Giant clams, which can grow to nearly four feet across, play an important role in the sea’s ecosystem by filtering pollutants in the water. Furthermore, the destruction required to remove them from the reefs kills off large swaths of coral, potentially exacerbating the already critical overfishing problem in the region because coral beds provide habitat for marine life.

Those who have studied the trade aren’t confident that these new regulations will change much. “While the new rule is very comprehensive, I am not sure how well or effectively it will be implemented,” said Zhang Hongzhou, a research fellow at Nanyang Technological University in Singapore, in an email. He said selling giant clams has always been illegal under other laws, but enforcement was a gray area. “My concern is that as long as there is huge demand for giant clam products, actions taken on the supply side will only achieve limited effects.”

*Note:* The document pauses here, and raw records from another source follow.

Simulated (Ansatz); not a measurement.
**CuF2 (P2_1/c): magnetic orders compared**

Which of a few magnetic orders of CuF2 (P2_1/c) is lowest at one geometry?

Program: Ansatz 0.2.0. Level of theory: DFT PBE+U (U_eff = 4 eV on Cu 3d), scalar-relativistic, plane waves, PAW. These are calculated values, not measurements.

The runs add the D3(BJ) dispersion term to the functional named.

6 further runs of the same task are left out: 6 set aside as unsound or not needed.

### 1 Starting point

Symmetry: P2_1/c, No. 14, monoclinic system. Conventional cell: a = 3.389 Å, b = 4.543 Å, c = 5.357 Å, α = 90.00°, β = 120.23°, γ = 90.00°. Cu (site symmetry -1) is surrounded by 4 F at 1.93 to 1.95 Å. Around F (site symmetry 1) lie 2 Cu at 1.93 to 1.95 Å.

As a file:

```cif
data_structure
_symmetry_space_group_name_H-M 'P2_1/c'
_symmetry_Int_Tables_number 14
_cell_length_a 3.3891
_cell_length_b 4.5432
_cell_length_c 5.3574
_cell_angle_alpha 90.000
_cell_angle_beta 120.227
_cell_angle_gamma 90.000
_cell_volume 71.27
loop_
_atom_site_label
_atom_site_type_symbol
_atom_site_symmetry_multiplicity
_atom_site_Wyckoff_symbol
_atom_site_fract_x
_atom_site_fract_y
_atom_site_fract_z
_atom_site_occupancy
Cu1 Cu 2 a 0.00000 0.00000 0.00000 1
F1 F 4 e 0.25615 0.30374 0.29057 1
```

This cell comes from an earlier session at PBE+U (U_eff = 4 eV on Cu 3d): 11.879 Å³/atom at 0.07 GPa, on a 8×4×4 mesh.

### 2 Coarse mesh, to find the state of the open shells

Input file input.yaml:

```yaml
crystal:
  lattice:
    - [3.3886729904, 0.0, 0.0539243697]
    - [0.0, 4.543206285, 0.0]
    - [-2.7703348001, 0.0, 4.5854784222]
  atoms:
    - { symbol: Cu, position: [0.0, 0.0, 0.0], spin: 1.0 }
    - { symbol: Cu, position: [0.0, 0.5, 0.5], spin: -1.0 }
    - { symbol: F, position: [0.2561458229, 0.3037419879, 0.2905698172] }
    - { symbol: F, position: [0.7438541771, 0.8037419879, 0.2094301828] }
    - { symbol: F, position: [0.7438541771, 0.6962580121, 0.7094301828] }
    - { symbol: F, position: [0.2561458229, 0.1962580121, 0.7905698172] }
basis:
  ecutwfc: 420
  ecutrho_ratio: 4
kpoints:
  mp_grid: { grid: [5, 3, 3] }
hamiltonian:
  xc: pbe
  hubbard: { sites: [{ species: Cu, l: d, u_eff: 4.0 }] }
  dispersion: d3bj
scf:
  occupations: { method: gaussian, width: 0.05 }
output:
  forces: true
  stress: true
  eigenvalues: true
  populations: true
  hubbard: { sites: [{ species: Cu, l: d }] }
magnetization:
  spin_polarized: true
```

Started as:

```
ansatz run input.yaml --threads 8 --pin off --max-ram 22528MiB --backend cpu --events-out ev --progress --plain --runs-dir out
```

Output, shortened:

Greg Poling at the Washington, D.C.-based think tank, the Center for Strategic and International Studies, however, notes that the market has seen a shift in the last year. "By many accounts, [Chinese President Xi Jinping's] anti-corruption drive undermined demand for the expensive jewelry and statues carved from giant clam shell, which is what finally put a halt to the devastating clam-digging throughout the Spratly [Islands]" in the South China Sea.

Still, Zhang said the market looked strong when he visited Tanmen in December. “The workers of giant clam workshops were quite busy making new products. You still can see the piles and piles of raw giant clams behind the main street.”